Are we in a housing market bubble?
How’s this for a statement? Property prices have not gone up, they’re not in a bubble, they never have gone up, they never will go up. This may sound crazy, but wait, we can explain.
Just look at the house prices in Australia over the last 100 years. From the early 1900s, they basically went nowhere all the way through to the 1950s.
Then, for the last 50 years, prices have gone nuts, they keep going higher and higher.
From 1960 through to the early 1980s, house prices suddenly doubled in value. Then they went sideways. Then from the early ‘90s, interest rates came down, prices increased a little bit, then more sideways action over the next decade or so. But after that they just took off and keep taking off. And each time the property market goes up, it keeps going higher and higher in value.
There’s a reason for this
It’s not because we’re great investors, it’s simply understanding how the monetary system works with Fiat currency and manipulation from the central banks.
It’s put us where we’re at now. Some people call it a housing bubble, but it’s not. It’s a currency bubble.
It’s not just property prices that have gone up, it’s your food, clothing, vehicles, living expenses, etc. Everything has been inflated away.
Let’s look at some basic numbers. People say property prices double every 10 years. Why does that happen? How does that happen?
You’re paying the same as you always have
Back in the early 1990s, you’re looking at about $200k for an average property in Sydney. Let’s assume you had an interest rate of 18% for that property. You’ve got a loan of $200k at 18%, which means you would have been paying $36k a year in interest.
Fast forward to the year 2000 and the property market has doubled. The property prices went from $200k to $400k, but interest rates went down to about 8%. So at that point, if you had a loan for $400k, 8% interest on that would mean you paid $32k per year in interest rates. That’s less money than you would have been paying on a property half that value a decade earlier… because of interest rates.
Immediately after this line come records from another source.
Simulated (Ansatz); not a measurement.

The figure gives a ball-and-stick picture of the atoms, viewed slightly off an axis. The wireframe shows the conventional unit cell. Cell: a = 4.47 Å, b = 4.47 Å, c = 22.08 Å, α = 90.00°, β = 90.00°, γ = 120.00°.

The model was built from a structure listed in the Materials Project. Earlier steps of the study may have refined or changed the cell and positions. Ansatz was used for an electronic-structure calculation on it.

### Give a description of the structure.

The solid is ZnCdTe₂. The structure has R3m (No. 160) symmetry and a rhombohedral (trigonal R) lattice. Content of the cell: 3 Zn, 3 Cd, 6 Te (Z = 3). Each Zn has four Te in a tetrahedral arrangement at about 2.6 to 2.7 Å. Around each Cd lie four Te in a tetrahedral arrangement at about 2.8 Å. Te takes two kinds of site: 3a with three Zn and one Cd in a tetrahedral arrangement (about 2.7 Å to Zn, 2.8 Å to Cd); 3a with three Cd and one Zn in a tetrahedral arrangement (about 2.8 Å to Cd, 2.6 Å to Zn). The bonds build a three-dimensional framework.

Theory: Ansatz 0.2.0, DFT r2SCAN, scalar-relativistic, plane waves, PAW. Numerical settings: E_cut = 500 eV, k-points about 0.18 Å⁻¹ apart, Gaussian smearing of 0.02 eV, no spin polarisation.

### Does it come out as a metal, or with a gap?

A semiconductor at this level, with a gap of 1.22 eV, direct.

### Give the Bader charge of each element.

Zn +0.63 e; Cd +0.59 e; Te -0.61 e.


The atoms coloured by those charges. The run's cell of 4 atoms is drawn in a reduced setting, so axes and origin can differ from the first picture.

Now look at the property market in 2010/2012, values have doubled and that property is now $800k. Interest rates by then were down to 5%. So a loan of $800k at a 5% interest rate would cost you $40k a year.
Fast forward again to 2021, that property may now have doubled to be worth $1.6m. People are currently paying 2-2.5% in interest rates. So let’s say you’ve got a 2% interest rate on $1.6m worth of loan…you’re paying $32k a year in interest.
Property is no less affordable than in 1990
So over the last 30 years, it appears that property prices have gone up significantly and people can’t afford it, but in reality it’s no less affordable than in 1990. You can still purchase because you’re paying a lower holding cost on the asset.
Is a property ever really worth $1.6m? It is with the right interest rate. If the interest rate was 1%, the property might go up to $4 million and still be costing you $40k a year.
Hold on to your assets
The best way to win big has been if you can take a property from a previous time through another property market cycle, watch the currency get devalued and then pay off today’s debt with tomorrow’s dollar. That way your debt becomes irrelevant with inflation. Once you understand that, you understand real wealth and hard assets.
Money will be worth less and less
Over the course of the next decade, a lot of people will struggle to afford food, and other cost of living items.
Sure, people may have money, but in this monetary system they are printing more and more money every week and it’s losing its value.
In essence, if you earned $1000 this week, that $1000 will never in the future be able to buy as much as it could this week. Money never buys you more than what it does on the day you earn it. So, get that quality debt, hang onto it and inflate it away with tomorrow’s dollar.